We have higher than normal (and higher than expected) spending, because of the recession,  We have lower-than-normal revenues, because of the recession and because of the tax cuts enacted in 2002-2004, revenues that are lower than they would be without the recession.

None of the current problem is a long-term issue. 

But the country's finances are being held hostage. 

The responsibility is not shared.  The responsibility is wholly that of the Republican members of Congress, who, offered a deal to reduce federal spending significantly below its long-term level, without additional tax revenue, said "No."

Even if, by doing so, the nation's credit and economic well-being suffer. 

Wednesday, July 27, 2011

Labor Market Rigidities and Unemployment

Murat Tasci and Mary Zenker have written an interesting Economic Commentary for the Cleveland Fed, looking at the relationship between labor market rigidities and the response of unemployment rates during the recent recession.  They focused on OECD countries.  What they found, using the OECD index of "Overall Strictness of Employment Protection" as their measure of labor market rigidity, is this:  In the OECD, countries with more strict employment protection experienced smaller increases in their unemployment rates during the "Great Recession", while countries with less strict employment protection (notably the U.S.) experieced larger increases in unemplyment rates.  However, in non-recessionary periods, countries with less strict employment protection tended to have lower unemployment rates than did countries with more strict employment protection.

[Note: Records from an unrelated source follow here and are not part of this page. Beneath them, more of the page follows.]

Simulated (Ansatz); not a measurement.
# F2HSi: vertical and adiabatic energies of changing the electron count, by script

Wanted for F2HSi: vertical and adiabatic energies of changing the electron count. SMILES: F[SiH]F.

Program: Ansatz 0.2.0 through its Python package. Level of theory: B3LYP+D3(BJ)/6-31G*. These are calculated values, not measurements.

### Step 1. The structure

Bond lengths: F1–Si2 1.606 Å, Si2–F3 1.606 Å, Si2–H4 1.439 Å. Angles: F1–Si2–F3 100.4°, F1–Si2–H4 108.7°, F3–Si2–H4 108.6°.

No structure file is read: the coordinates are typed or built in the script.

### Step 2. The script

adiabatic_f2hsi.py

For example, the unemployment rate in the U.S. (least strict protection) rose by more than 4 percentage points during the recessions, while in France (4th most restrictive) saw an unemployment rate increase of less than 2 percentage points.  Both had total GDP declines during the recession of about 4% to 4.5%.  However, the unemployment rate in France was consistently 2 - 3 percentage points higher than in the US from the trough of the previous recession (in 2001).

What I find interesting, but unable to do much with (because finding the relevant data for France, or other countries, is apparently more difficult than it is for the U.S.), is that Tasci & Zenker say nothing about the labor market rigidity often cited as a major contributor to flexibility in labor markets--wage rigidity (or its converse, wage flexibility).  We would expect countries with more flexible wages to display smaller increases in unemployment during recessions (although our expectations about average levels of the unemployment rate are less clear).  So what can we say about wage flexibility?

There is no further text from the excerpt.